Indonesia’s fishery and coal commodities have been included in highly undertaxed sectors where the gross domestic product (GDP) contribution is far more significant than its tax contribution.
ndonesia has been losing about Rp 7.3 trillion (US$480 million) annually over the last decade through illicit financial flows (IFF), such as tax evasion and theft within the coal and fishery sectors. The sum was more than what the country received in development aid, as the latest Prakarsa study has shown.
The estimate in the IFF on Fishery and Coal Trade 100-page report is the most comprehensive for Indonesia’s two misinvoicing commodities. Using the Gross Export Reversal method, it compares the recorded trade value by Indonesia with all the partner countries in the fishery and coal sectors during the last 10 years.
The losses also stemmed from underreporting and cost and profit shifting to tax havens. In this case, most companies act as traders who live in countries with more efficient tax rates and even tax havens.
The report notes Indonesia's illicit value of $14.5 billion per year for only these two commodities and calls Indonesia a “benefactor of natural resources to the world,” echoing economists' observations that an actively developing Indonesia is one of the highest natural resources net capital exporters because of this trend.

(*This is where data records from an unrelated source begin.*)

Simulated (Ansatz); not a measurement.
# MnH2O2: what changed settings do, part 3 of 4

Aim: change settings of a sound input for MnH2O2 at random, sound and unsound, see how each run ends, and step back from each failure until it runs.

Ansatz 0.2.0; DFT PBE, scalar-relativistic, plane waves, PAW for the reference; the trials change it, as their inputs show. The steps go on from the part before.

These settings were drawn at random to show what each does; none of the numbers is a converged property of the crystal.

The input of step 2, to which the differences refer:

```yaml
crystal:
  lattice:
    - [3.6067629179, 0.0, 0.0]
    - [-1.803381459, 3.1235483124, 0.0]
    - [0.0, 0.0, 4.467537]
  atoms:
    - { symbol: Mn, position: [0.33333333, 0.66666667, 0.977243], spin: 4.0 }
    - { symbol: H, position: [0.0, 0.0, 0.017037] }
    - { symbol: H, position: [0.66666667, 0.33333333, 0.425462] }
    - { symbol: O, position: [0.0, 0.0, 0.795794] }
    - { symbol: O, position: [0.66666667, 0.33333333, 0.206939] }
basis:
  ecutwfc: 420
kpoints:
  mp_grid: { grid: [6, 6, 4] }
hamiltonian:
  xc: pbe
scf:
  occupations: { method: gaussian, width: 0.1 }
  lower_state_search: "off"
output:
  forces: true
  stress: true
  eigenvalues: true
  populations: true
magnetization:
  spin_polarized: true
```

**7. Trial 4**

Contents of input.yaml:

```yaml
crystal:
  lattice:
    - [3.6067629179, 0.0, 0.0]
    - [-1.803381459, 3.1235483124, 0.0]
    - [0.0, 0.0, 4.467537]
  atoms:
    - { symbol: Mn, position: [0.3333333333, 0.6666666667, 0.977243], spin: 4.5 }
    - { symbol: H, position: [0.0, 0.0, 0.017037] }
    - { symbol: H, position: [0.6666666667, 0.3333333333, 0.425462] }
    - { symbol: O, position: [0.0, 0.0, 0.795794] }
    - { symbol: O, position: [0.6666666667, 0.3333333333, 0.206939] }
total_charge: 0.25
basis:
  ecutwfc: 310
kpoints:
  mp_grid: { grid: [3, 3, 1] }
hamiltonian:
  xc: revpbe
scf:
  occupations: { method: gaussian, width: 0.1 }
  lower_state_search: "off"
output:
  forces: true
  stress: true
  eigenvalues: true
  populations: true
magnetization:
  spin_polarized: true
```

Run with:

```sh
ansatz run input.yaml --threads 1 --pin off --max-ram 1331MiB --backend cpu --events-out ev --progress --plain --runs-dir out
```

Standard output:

The report also shows the export value of coal briquette commodities accounts for nearly three-quarters of the total annual figure. For example, it shows one sub-commodity, bituminous coal, for 49 percent of total under invoicing exports worth $13,2 billion in 2021.
On these IFF issues, several financial motives commonly make it happen. Still, the numbers came mostly from underreporting, tax avoidance under profit shifting to tax havens.
Understating a commodity's actual value and countries’ trade partners will help the government minimize money leakage gaps and identify state revenue maximization through concealed trade profits abroad, depriving developing countries of foreign exchange and eroding their tax base.